My Pivot and slide pants

Really only another sewer would not think this whole process is crazy. Uploading unflattering pictures of my body in pants that are in varying degrees not that successful - but as nuts as this seems I am finding this very interesting. My apologies for the quality of the photos, yet another technical hurdle but hopefully some other sewer somewhere will find this interesting or at least useful. 

I am going to make another pair in a lighter fabric this week for possibly more useful pictures, taken in the daylight.

As you can plainly see I am one ordinary sewer just trying to find a way to make some comfortable pants.

These three pictures here are of my P&S experiment, and I have to say I am pretty surprised and pleased with the results. This whole thing about starting from a pattern two sizes too small and adding on seems to have worked for me. As you can see it has given me the fabric where I need it (these are very comfortable pants) but has moved me away from the baggy back and baggy legs of earlier experiments.  I think the legs are a whole lot more flattering and the wrinkles are surprisingly few, and essentially there were no post-first edition changes or additions to this pattern after I had done the initial on the fabric, cutting, and adjusting manipulating the pattern at the layout stage. This is actually pretty impressive I think and if a sewer got really comfortable with this method and her own body I can see getting to a stage where you could work with many out of the envelope patterns and get a pretty good fit by just pivoting and sliding as you cut. This pair is made out of a navy rayon blend and since I had run through this once with my test pair, I reckon it took me only about 15 minutes longer to do this pivot and cutting than if I had cut out this pattern unaltered.

I am definitely going to do a brown paper pattern edition of this pattern and try this approach again in another more fashionable pattern and have a good look at how to do this method on bodice fitting.

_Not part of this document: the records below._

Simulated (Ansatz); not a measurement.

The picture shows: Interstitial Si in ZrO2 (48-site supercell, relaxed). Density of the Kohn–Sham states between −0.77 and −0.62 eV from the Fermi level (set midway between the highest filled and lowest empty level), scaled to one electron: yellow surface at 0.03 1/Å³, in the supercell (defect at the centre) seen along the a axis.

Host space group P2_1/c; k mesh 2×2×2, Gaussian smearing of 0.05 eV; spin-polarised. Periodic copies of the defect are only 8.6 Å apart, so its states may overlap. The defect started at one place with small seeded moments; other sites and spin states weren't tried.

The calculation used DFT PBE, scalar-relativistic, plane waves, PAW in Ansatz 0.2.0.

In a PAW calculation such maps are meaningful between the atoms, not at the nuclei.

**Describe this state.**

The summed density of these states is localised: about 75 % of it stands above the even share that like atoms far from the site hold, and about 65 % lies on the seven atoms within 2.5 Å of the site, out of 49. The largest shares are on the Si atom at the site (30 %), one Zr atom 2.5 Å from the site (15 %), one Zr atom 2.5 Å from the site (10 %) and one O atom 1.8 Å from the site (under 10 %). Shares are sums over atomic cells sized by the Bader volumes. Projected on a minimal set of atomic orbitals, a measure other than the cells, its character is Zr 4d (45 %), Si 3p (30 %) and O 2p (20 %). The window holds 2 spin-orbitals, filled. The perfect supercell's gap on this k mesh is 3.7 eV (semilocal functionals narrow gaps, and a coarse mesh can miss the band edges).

Since I graded the last method I should do that for pivot and slide.

Ease of use: first time I would say about a -B, once you get used to how to measure the pattern about an A.

Results without further fiddling about an A too, for a body like mine with straight sides, not really heavy legs but weight in the middle, the "menopad" my friends call it. 

I would like to hear how other sewers with different figures manage with this method.